Most importantly, what purpose do you
intend to use the amp for? IE:
Used as a point source beside harp versus creating
big volume in a room?
Does the physical size/ volumes/ looks fit your
shtick as a harpist? (important at weddings etc)
Can you lift it? Now and in 10 years?
Will it fit in car?
120V versus battery? (busking, outdoors, setup
time)
Does it need a preamp for your pickup?
Do you want to use a vocal microphone?
Background noise from circuitry?
Resale value?
We use the Crate Taxi with an added speaker socket spider
on the side so that it can be used on a speaker stand.
Pros: Battery lasts forever, point source sound in any location,
fast setup, no pick-up preamp, uses vocal mic, great for weddings-
outdoors - mini concerts, good to great sound depending on
how used. Works best when used only to double or triple harp
volumes.
Cons: You got to like yellow (Looks great under white linens
or beside a black harp in a jazzy/upbeat marketing setting),
will not fill a larger space well with sound for concerts
(we use a sound system for that), has a very narrow sound
dispersion which gives uneven sound distribution up close
(good however for focusing sound in front of harp - throwing
sound long distance or bouncing off ceiling).
Safety: A major grouping of non-industrial electrocution fatalities
in the USA is comprised of musicians. A good percentage of
the musicians were no different than you. Buy a three prong
circuit
tester at the hardware and test every circuit for ground.

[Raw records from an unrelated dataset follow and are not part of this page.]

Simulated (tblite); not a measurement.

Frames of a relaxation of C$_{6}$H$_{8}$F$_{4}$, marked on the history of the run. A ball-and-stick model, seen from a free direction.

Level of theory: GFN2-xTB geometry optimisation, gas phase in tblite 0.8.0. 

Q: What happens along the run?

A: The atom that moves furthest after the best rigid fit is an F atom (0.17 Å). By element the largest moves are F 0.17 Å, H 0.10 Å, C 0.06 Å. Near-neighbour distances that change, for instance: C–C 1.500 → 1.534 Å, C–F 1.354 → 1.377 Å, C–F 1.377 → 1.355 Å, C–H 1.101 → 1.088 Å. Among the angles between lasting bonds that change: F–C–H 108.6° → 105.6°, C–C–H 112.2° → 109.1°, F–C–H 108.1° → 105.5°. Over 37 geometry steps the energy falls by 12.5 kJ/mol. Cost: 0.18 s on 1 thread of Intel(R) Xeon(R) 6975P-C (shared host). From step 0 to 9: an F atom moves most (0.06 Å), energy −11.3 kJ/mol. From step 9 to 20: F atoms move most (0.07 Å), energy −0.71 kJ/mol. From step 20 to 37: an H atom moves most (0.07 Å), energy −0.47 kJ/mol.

We get a 5-10% ground/ miswiring failure rate (where you would
least expect it too). Never play with the ground lifted/ not
present. Never play on damp/ wet ground If you are playing
for dollars you are carrying a very significant commercial
liability, for financial piece of mind use a GFCI
shock ground protector. I would use one under any circumstance
anyway. An additional surge protector/ RFI is needed for digital
functions (digital reverb) or else the fridge in the kitchen
may "crash" your amp with distortion or worse.
Pro continued: The Crate Taxi has none of these safety concerns
(battery)
Enuff
I will add your knowledge and
experience to the “mix” if it can add to the effectiveness
of these articles. The rest of the Harp Amplification Series
is available here.
Stephen Vardy
Harpsound
Audio
[email protected]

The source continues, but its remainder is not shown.